Pop years are a bit like dog years, shorter than most other time frames.
More probably happens in six months in music than in most other human endeavours, save the tech sector and international relations. By any calculation, these Frank Ocean gigs – two sold-out capital shows and a slot at Wireless festival – have been a long time coming.
The last time Ocean played in London it was 2011 and he was an enigmatic affiliate of bratty LA rap crew Odd Future, the sultry-voiced curveball in their attention-seeking games. The venue was a cramped basement in east London, and Ocean had only released a free-to-download solo mixtape called Nostalgia, Ultra to frissons of pleasure among the cognoscenti.
Two of those Nostalgia, Ultra tracks remain among the giddiest highs this evening, where the crowd now numbers nearly 5,000 ("There's a lot of you motherfuckers here," Ocean notes, wonderingly, at one point). Two songs in, Novacane is an analysis of emotional numbness screamed back by the crowd that ends on a fierce coda. This time, instead of a couple of machines, Ocean brings a band with him, all in suits, whose bearded, long-haired guitarist looks like a lounge lizard but plays like a dream. Later, Ocean sings Swim Good a cappella, one of those shivery moments where the singer is virtually drowned out by the crowd. There are horns, too, adding golden flashes to a majority of tracks.
The 25-year-old, born in California and raised in New Orleans, has been on a steep upward trajectory. Hurricane Katrina demolished his studio and sent him back west, where the man then known as Christopher "Lonny" Breaux worked as a backroom tune merchant before recalibrating his priorities. Two years on from his UK debut, Ocean is now the polisher of two Grammys; the author of a further studio album, Channel Orange, which was voted the best of 2012 in many quarters; a ground-breaker – having discussed his love affair with another man; and the deployer of thunder-stealing guest vocals on tracks by Kanye West and Jay-Z. Ocean's most recent assist – on Jay-Z's Oceans – is so terrific I can't help but feel let down that he doesn't smuggle it into the set somehow.

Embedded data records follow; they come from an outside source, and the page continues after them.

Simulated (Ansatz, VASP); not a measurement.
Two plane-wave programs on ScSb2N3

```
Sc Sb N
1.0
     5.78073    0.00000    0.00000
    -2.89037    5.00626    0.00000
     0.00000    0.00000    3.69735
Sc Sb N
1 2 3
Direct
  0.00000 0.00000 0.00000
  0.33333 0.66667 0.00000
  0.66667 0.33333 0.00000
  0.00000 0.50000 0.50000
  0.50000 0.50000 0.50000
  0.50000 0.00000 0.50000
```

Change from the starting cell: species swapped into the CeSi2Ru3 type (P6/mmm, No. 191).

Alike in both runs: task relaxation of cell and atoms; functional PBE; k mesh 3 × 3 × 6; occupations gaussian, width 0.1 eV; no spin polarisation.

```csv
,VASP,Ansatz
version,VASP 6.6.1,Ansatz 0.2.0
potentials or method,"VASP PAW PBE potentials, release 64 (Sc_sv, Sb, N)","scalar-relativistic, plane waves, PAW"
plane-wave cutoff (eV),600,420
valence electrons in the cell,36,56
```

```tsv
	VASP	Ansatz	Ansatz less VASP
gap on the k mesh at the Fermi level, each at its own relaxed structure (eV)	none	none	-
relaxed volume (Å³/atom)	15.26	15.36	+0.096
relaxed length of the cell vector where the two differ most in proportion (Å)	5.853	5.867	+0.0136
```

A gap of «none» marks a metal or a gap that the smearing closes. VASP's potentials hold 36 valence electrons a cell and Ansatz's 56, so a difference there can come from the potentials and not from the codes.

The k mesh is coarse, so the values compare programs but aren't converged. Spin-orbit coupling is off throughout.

There aren't really many other let-downs tonight. The sound booming around the room is echoey, often swamping Ocean's versatile voice. So does the incessant shrieking, an occupational hazard of getting several thousand overexcited converts (male, female, straight, not, all hues) together under a high ceiling. It's an issue because Ocean has the range of a soul great, the swagger of an R&B bad boy, the ear of a rapper – not to mention the intellect of an artist who hates being pigeonholed – and he deserves to be heard.
The intricacies of two new songs remain something of a mystery. Debuted in Munich last month, the promising Feel California opens with a warm vocal melody about ease and sunshine, and an unassuming backing. Later in the set, Anything for You feels even more straightforward, a love song with just guitar as accompaniment. Their undercurrents will doubtless be revealed in time.
There is, of course, no schedule as far as Ocean is concerned. Having gained the upper hand with his record label, Def Jam, after he released Nostalgia, Ultra without its say-so, he is in the midst of a self-funded global jaunt – the bafflingly titled You're Not Dead tour – which, according to the singer's Tumblr, isn't formally supporting a release. He's writing and interspersing that solitude with the roar of crowds. The author of Pyramids wanted to go to Egypt as well, but civil unrest there has rerouted his itinerary. Announced by its nagging synth hook, Pyramids is greeted like a hit, despite not actually being a chart hit (No 129 in the UK).
He is, he says, taking the opportunity to take pictures of clouds from aircraft. Clouds figure significantly tonight, like water does in Ocean's work. When we're not watching a video of a yellow BMW rolling endlessly across salt flats (Ocean also really likes vintage Beemers), the backdrop is all blue skies and fluffy clouds. His trousers, too, at first seem to be a blue-black camouflage pattern, but on later inspection feature skies peppered with black storm clouds. (For reasons not quite explained, photographers were not allowed into Tuesday's gig, so the image accompanying this review is from another show.)
The trousers are no accident. As the excellent Sweet Life and Super Rich Kids attest, Ocean is a great observer of the sunny uplands of leisured youth. But he's even better at bad internal weather. Bad Religion, in which he confesses his heartbreak to a Muslim taxi driver, is one of those performances where time actually seems to slow down.